Saturday, May 26, 2007

Calling Theseus


Frank Paynter: Why should we think that they, the JSTOR management, will be interested in tearing down the ivy covered walls when their stakeholders are the ones most interested in creating a distinction between “University” and non-academic culture? It remains for us, the interested parties, to find a way through the maze and a way to straighten out these crooked paths.

Via Stephen Francoeur: "Although Google Scholar is very useful for identifying the title, author, and other bibliographic information associated with an article, very often one cannot use Google Scholar to access the full text of an article. This is because Google Scholar's results page may point to articles in restricted databases that require a subscription or payment to access the full text.

"For each article returned with the Google Scholar results, OpenURL Referrer will add a link to your local library's database, as shown in the picture below. If your library has access to the article, the link will bring you to a page from which you can access the article. These links are similar to the "Institutional Access" links recently introduced by Google. However, OpenURL Referrer can produce links for any public or instututional library that supports OpenURL, not just the ones supported by Google."

AKMA: Were I not loath to compare my friend to a former B-movie actor, I might wish that Tom exhorted his interlocutor, “Mr. Heterick, tear down these firewalls!”

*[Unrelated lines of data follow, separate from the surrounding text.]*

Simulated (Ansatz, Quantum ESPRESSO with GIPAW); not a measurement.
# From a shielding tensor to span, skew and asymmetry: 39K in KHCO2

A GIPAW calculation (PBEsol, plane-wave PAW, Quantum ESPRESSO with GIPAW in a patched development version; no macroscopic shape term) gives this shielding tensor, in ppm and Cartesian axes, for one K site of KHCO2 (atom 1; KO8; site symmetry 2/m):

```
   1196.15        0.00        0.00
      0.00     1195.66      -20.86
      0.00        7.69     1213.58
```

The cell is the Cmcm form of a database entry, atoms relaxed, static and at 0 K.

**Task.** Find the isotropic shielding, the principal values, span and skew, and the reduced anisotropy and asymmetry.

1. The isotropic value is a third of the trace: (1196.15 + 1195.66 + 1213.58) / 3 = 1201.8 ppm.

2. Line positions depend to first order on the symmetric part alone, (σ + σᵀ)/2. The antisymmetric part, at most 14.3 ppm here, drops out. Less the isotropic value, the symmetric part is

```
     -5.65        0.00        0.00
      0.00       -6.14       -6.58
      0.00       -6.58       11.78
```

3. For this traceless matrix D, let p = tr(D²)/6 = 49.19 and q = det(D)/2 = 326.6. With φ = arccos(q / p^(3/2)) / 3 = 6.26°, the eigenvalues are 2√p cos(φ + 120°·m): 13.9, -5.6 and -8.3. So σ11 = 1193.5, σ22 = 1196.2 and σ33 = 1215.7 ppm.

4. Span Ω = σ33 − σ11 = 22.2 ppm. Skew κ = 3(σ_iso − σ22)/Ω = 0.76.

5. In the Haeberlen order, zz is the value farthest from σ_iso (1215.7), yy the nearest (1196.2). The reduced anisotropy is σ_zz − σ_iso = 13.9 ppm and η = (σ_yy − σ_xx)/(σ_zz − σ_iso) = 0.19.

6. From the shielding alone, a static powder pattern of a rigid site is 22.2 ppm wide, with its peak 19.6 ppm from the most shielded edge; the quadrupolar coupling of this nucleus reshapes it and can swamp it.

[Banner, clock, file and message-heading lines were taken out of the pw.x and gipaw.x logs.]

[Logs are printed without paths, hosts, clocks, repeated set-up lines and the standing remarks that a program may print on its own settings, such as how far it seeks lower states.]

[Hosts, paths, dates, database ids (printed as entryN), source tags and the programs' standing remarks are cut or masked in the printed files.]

Maxine Clarke: Microsoft's scholarly search engine, Live Search Academic, has been available in a beta (trial) version for more than a year. Launched 18 months after Google Scholar, it has a lot of catching up to do in order to make researchers aware of it and want to use it in preference to other search services.

Update: I don't know exactly what to make of Al Gore, but I believe that the labyrinthine knot of reference is very much at the heart of what he's talking about here:
Gore taps James Madison, Thomas Jefferson, political theory, new technology, and cognitive and developmental psychology to blame the "withdrawal of reason from the public sphere" on profit-crazed disruptions of what should be the mutually reinforcing openness of free markets and democratic communication. Truthout

2 Comments:

Blogger Jon said...

He notes that Internet openness is reviving the mental stimulation of reading and writing, and its interactivity is reviving Revolutionary-era pamphleteering, generating new "committees of correspondence" and strengthening a "meritocracy of ideas" instead of letting conglomerates corner the "marketplace of ideas."

I suppose the problem thecorporations and Bushies pervceive is that in the longer-term knowledge may still be power, or at least more powerful than propaganda. So, they seek to close off access to any knowledge other than what they say should be knowledge, locking up that marketplace of ideas

5/27/2007 3:03 AM  
Blogger Tom Matrullo said...

This morning's newspaper offers nothing about the world, or even about what might be going on in the local area. But it has an entire themed section relating every article to Pirates of the Caribbean.

The deepest section: The TV listings.